How MMR is Calculated in Dota 2

Every ranked Dota 2 player knows that more wins equals more MMR, but that hardly tells the full story. In Dota 2, MMR is calculated based on a variety of factors.

MMR calculation happens every season, but after a player has already been calculated once their MMR will always be a reflection of that. So if in the past you were ranked at Divine but then lose all 10 placements, you won't suddenly drop to Herald, instead the game will take into consideration your previous peak skill and adjust based on that.

However calculating a fresh MMR in ​Dota 2 is a whole other beast entirely. Now, before going into the specifics of it it's important to make a distinction between two concepts: visible MMR and hidden MMR. The biggest difference here is that visible MMR only affects which teammates and opponents you will queue into in Ranked matches only. Invisible MMR affects this in normal matches. Many stat tracking sites (like dotabuff, etc) will display the rank of a normal match. Dotabuff does it by classifying matches as normal skill, high skill and very high skill. Invisible MMR never really drops, in an attempt to prevent smurfs/account boosting.

So with that out of the way, here's how MMR is first calculated. In your first ever match of Dota 2, you are assigned randomly to a "normal skill" match, so somewhere in the 2k-3k range (Crusader/Archon). After that, Valve makes sweeping adjustments based on performance in subsequent games. A good player will quickly skyrocket to higher invisible MMRs, as the game is trying to figure out where to place them and will make large adjustments.

Players will increase in MMR based on pretty much everything that can be quantified: hero damage, creep score, kills, deaths, gold per minute, etc. These are all just as important as to whether or not a match was won. And so when a player is finally ready for ranked, the game has a pretty good idea of where that player will stand in a ranked game, so for the first match it places them in a ranked skill bracket equivalent to the invisible MMR value. In the following placements, MMR will change more drastically than after the MMR is made visible. The more matches a player has will determine how much MMR is gained/lost during placements.

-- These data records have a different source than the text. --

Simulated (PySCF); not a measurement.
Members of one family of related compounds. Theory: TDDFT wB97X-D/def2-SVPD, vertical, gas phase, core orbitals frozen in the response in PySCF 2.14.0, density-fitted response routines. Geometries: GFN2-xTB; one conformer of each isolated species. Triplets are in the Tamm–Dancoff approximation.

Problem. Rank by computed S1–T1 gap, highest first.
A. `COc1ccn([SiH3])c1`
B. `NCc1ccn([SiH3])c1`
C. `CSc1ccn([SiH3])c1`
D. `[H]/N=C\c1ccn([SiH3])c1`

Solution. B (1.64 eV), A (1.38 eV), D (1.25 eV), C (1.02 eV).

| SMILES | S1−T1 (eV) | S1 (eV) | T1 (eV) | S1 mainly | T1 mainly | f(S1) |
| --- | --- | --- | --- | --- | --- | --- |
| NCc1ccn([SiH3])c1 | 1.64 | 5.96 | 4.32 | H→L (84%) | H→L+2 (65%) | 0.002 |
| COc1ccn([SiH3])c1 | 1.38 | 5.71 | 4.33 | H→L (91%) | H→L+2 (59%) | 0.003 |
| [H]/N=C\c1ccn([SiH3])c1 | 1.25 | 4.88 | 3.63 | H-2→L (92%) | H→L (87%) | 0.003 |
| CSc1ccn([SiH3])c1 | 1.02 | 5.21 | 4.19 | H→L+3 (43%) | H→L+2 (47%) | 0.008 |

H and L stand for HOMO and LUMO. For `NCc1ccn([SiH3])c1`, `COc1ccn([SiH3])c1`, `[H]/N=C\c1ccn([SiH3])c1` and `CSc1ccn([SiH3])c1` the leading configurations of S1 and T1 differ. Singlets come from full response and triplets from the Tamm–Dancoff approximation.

After placement, the MMR change in a given match is pretty easy to figure out. The game will add up the separate MMR totals from each team and place a "bet" on which team is more likely to win. If that team wins, they get less MMR, and if the other team wins they will get more MMR because game predicted they would lose. 

To sum it up, MMR gain and loss is weighted more heavily the less matches a player has. Invisible MMR factors into initial ranked placement, but not after, as MMR gain and loss after a ranked match solely depends on the average MMR of the match.